[Math] How to compute the average distance till intersection within a triangle in $\mathbb{R}^2$

computational geometryeuclidean-geometrymg.metric-geometrytriangles

You are given 3 points in $\mathbb{R}^2$; $A$, $B$, $C$ forming a triangle with area > 0. You pick an arbitrary point inside $ABC$ and an arbitrary direction. After some distance $d$, you will intersect some side of a triangle. The task is to compute the expected $d$ for a given triangle. Also, it would be nice to know the whole distribution. What kind of distribution (e.g. uniform, normal) would it be?

Next, what if I have a complex polygon? Can I combine my knowledge from individual triangles somehow to compute mean and distribution for the convex polygon?
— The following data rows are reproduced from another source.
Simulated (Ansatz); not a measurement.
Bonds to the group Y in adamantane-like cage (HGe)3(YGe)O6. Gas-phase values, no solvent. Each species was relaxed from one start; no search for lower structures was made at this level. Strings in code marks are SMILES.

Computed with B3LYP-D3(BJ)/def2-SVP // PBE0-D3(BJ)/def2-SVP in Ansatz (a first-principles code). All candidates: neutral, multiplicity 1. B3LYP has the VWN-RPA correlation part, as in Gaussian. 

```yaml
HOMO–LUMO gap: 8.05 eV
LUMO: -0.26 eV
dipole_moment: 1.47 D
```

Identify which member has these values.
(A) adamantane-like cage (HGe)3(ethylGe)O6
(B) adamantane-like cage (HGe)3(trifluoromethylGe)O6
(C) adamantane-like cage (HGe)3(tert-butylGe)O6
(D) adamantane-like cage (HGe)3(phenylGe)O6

Finally, how about a non-convex polygon?

Best Answer

If you call the random variable you described X, then it's much easier to compute the expected value of X2. Indeed, for any point P inside triangle ABC, the expected value of X2 where X is the length of a ray through P intersected with the interior of ABC is just the area of ABC divided by π—imagine trying to compute the area of ABC using polar coordinates with origin at P.

You can use a similar trick to write the expected value of X in terms of the average value of 1/d(P, Q) where P and Q are selected uniformly at random from the interior of triangle ABC, but this doesn't seem terribly helpful.